The album comes across as Gilberto performing solo.  Nonetheless, Sonny Carr appears regularly on light and gentle percussion, and Miúcha (Gilberto’s wife or girlfriend at the time) provides vocals on one song.  Like many Brazilian musicians, Gilberto had multiple self-titled releases.  This one is sometimes dubbed the “white album”.  The oft reclusive Gilberto had lived in the United States through much of the 1960s, then moved to Mexico for about two years, and then moved back to the United States where he lived at the time this album was recorded, supposedly in New Jersey; he returned to Brazil in 1980.
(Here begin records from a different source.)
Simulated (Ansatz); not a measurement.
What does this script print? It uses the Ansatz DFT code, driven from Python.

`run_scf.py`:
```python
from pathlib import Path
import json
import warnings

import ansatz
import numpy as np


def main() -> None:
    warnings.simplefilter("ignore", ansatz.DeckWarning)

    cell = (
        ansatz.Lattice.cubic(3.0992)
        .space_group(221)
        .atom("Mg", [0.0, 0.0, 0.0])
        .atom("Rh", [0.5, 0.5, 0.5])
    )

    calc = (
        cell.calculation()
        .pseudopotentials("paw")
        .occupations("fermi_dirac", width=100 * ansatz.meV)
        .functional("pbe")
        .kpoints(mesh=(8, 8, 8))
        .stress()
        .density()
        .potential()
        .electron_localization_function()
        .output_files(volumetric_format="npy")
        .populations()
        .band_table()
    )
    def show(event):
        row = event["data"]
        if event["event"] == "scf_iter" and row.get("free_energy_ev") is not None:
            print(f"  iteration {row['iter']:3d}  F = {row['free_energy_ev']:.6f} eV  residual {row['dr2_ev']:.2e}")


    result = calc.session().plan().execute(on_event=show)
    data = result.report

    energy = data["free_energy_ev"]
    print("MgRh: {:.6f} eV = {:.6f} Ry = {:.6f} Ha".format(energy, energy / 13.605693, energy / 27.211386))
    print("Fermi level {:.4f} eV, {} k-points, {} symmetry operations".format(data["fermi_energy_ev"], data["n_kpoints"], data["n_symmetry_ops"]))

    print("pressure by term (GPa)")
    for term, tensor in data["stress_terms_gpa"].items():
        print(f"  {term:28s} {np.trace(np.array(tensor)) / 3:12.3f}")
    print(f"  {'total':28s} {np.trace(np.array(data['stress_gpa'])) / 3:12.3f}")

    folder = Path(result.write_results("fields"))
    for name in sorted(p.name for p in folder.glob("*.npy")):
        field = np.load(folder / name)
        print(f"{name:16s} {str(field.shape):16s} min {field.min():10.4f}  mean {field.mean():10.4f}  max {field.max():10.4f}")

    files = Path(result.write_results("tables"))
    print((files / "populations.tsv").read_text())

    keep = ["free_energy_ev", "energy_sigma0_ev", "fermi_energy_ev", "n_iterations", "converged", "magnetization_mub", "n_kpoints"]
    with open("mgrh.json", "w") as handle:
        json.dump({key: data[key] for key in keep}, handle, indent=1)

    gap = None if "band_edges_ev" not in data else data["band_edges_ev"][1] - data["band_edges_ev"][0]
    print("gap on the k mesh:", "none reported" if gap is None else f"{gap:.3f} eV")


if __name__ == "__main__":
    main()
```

In many ways, this is a flawless album, as much as such a thing is possible.  Gilberto has a lightness to his voice and guitar playing that speaks to the resilience of inner resolve.  The recording fidelity is excellent (Wendy Carlos served as the recording engineer and Rachel Elkind the producer).  If the sunny existentialism of bossa nova was always one of its defining and most appealing features, this is an album that confirms relevance beyond its faddish commercial peak.

The opener is Antônio Carlos Jobim‘s “Águas de Março” (“The Waters of March”), one of the most highly acclaimed Brazilian songs of its time, performed with a placid, self-content attitude toward the meaningless cycles of nature and the seasons and fully embracing the arbitrary, stream-of-consciousness wordplay of the lyrics.  It is followed by Gilberto’s own “Undiú,” with mostly wordless vocalizations and singing that approaches guttural-sounding throat singing.  This leans toward a Zen-like attitude, contemplating the universe and offering statements outside language.  “Eu quero um samba” opens side two of the original LP, and has some of the most insistent guitar playing on the whole album, bolstered by Carr’s lightly tapped percussion.  Despite the minimalist instrumentation, there is much happening on this album, which is tinged with nostalgia and sentimentality (a song about Gilberto’s young daughter, “Valsa (Como são Lindos os Youguis) (Bebel),” and a version of Gilberto Gil‘s “Eu Vim da Bahia” [“I Came From Bahia”]), yet also dry and aloof as well, with the vibrato-less vocals and a sometimes cloistered attitude.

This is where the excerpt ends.